Luminalt solar installation on San Francisco home (Getty Images)
Ha! Got you, didn’t I?!
The real story is about the progress we’re making toward zero carbon. A couple of recent milestones are adoption by the California Energy Commission (CEC) of the State’s building energy standards, Title 24-2019, effective January 1, 2020, and CA Senate passage of SB 1477 (Stern, Low-Emissions Buildings Market Development); the bill is now making its way through the State Assembly.
While much has been published about the landmark solar mandate in Title 24-2019 — the first time a state has required installation of photovoltaics (PVs) on residential projects — mainstream media outlets have largely overlooked the significance of this code update as a step on the journey, set in motion in 2006, towards the State’s “big, bold” zero net energy (ZNE) goals. Requiring PVs doesn’t achieve ZNE, as the arrays are only required to offset ‘typical electric uses’ — i.e., excluding the typical (and not inconsequential) gas loads of space and water heating, cooking, and clothes drying. However, it’s a step in the right direction. Of particular note is that this version of Title 24, like all its predecessors, was required to meet stringent rules ensuring cost-effectiveness — that is, the standards must save consumers more than they cost. While many who work in this field (myself included) believe the cost-effectiveness test needs to be updated to encompass societal costs associated with fossil fuel combustion, the current rules do ensure that the solar mandate will not pose a financial hardship to new home buyers (notwithstanding propaganda to the contrary by nay-sayers).
In today’s San Diego Union-Tribune, CEC’s Commissioner Andrew McAllister provides a good overview of the requirements. “From day one, the savings from lower electricity bills more than offset any additional payment associated with financing through a mortgage. Costs will be even lower by 2020, especially in large developments where solar equipment will be procured and installed in bulk. The standards also allow larger, community-scale solar instead of individual rooftop systems — another potential cost-reducer. And exemptions to the solar requirement apply for shaded sites and infeasible roof configurations, and where local power is uncommonly inexpensive.” McAllister goes on to remark that the new standards also “encourage grid-friendly technologies such as battery storage, thermal storage and demand response to be installed alongside solar. The standards also make it easier to build an all-electric home — a clean, low-carbon trend that is expected to grow.” Furthermore, as an alternative to purchasing PVs outright, home buyers will have the option of leasing a PV system at very low or no up-front cost.

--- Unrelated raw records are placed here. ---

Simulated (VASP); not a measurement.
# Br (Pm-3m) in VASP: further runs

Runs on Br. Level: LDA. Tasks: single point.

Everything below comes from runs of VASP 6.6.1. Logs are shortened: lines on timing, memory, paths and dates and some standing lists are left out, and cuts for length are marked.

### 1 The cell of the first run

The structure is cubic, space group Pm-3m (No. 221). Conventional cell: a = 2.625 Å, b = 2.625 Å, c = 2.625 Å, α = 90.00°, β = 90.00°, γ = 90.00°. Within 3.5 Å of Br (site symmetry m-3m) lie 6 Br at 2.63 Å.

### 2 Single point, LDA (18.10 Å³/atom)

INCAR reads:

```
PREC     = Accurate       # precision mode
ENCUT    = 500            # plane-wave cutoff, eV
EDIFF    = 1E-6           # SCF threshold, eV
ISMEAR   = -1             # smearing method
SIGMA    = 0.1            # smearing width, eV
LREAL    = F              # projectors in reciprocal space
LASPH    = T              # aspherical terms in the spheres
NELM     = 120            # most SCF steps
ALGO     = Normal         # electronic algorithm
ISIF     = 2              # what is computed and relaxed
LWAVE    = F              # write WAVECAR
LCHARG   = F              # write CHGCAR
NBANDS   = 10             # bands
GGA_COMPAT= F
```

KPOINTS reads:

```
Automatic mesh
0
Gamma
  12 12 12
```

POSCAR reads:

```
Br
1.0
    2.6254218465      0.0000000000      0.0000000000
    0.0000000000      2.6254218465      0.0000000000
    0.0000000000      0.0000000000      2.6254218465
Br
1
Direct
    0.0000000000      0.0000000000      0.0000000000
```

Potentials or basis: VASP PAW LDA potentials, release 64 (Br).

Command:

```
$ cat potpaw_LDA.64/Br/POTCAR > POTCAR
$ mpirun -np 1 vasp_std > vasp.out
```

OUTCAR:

While it’s somewhat doubtful if California will ever truly mandate ZNE on individual residences — for perfectly good reasons, including the emergence of potentially more cost-effective alternatives such as the community solar approach that McAllister cites — the State is forging ahead on the path to zero carbon, which is, after all, the real goal; ZNE was simply conceived as a means to that end.
SB 1477 is described in a support letter submitted to Senator Stern on June 13 as providing, “technology-neutral incentives directly to builders and developers to design and build low-emissions buildings, and [spurring] innovation in the market for space and water heating equipment in California … This bill also targets incentives to Californians who need and deserve the most support. Higher incentives will go to low income housing and buildings in disadvantaged communities. In addition, space and water heating equipment that are most likely to improve the health, safety, and energy affordability of low-income households will be prioritized.”
The letter, signed by Design AVEnues and nearly 40 other organizations, was drafted by Natural Resources Defense Council (NRDC), which has been leading the lobbying efforts on this important climate change bill. NRDC’s Pierre Delforge reports, “Following amendments in the Senate, the bill now proposes that the market development programs be funded from an annual allocation of 5 percent of the cap and trade allowance revenues received by electric and gas utilities. SB 1477’s incentive programs are well aligned with the purpose of the cap and trade allowance revenue to fund GHG reduction programs, and using this funding source would avoid any impact on rates.” The bill will be heard by the Assembly Utilities Committee on June 27, and support letters are due by June 21. The draft bill can be reviewed and comments can be submitted on the State’s website (here).